This post was imported from my old Drupal blog. To see the full thing, including comments, it's best to visit the Internet Archive.

Whatever algorithm you use to calculate Levenshtein distance, one of its great features is that you can tweak the cost of letter substitutions. For example, you can do a case-insensitive comparison of two strings, or perhaps more interestingly a semi-case-sensitive comparison of two strings, where the cost of replacing a character for its upper or lower case equivalent is less than the cost of replacing a character with an unrelated character, but more than zero. But that requires knowledge of whether and how two characters are related.

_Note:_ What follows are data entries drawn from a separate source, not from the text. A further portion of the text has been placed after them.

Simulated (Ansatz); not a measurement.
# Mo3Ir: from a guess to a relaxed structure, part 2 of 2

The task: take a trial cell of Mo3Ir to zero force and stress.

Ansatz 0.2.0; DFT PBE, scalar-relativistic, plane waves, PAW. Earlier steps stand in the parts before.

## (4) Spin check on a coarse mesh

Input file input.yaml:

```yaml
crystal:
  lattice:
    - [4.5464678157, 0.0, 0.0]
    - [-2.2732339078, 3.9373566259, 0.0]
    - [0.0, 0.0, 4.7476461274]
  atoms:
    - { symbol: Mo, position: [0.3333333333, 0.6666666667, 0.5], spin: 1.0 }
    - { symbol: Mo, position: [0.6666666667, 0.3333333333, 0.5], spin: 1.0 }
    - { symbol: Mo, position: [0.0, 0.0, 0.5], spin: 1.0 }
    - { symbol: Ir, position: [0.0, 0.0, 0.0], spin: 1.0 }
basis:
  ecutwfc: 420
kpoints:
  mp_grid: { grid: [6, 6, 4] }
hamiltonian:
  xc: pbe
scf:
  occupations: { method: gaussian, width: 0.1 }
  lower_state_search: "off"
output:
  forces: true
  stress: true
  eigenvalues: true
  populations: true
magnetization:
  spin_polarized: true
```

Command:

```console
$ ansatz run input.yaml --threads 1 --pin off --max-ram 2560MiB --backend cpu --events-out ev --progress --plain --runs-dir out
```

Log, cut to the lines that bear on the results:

Of course all that information is stored in the Unicode Database, which are a bunch of text files in a structured format. I looked for an XML version but couldn’t find one (well, Googling “Unicode database XML” isn’t much help). So I downloaded UnicodeData.txt and NamesList.txt and put together an XSLT 2.0 stylesheet to create an XML version of the Unicode database.

The XML contains practically everything that you can get from those two files, which means:

  • block and subblock structures
  • hexadecimal and decimal codepoints
  • names, aliases and comments
  • category and numeric information
  • uppercase, lowercase and titlecase equivalents
  • decomposition of various kinds
  • related characters
  • bidi information

It might prove easier to search than grepping the text files, if you’re used to using XPath. I might split it up and put together an AJAX browser, in my Copious Spare Time.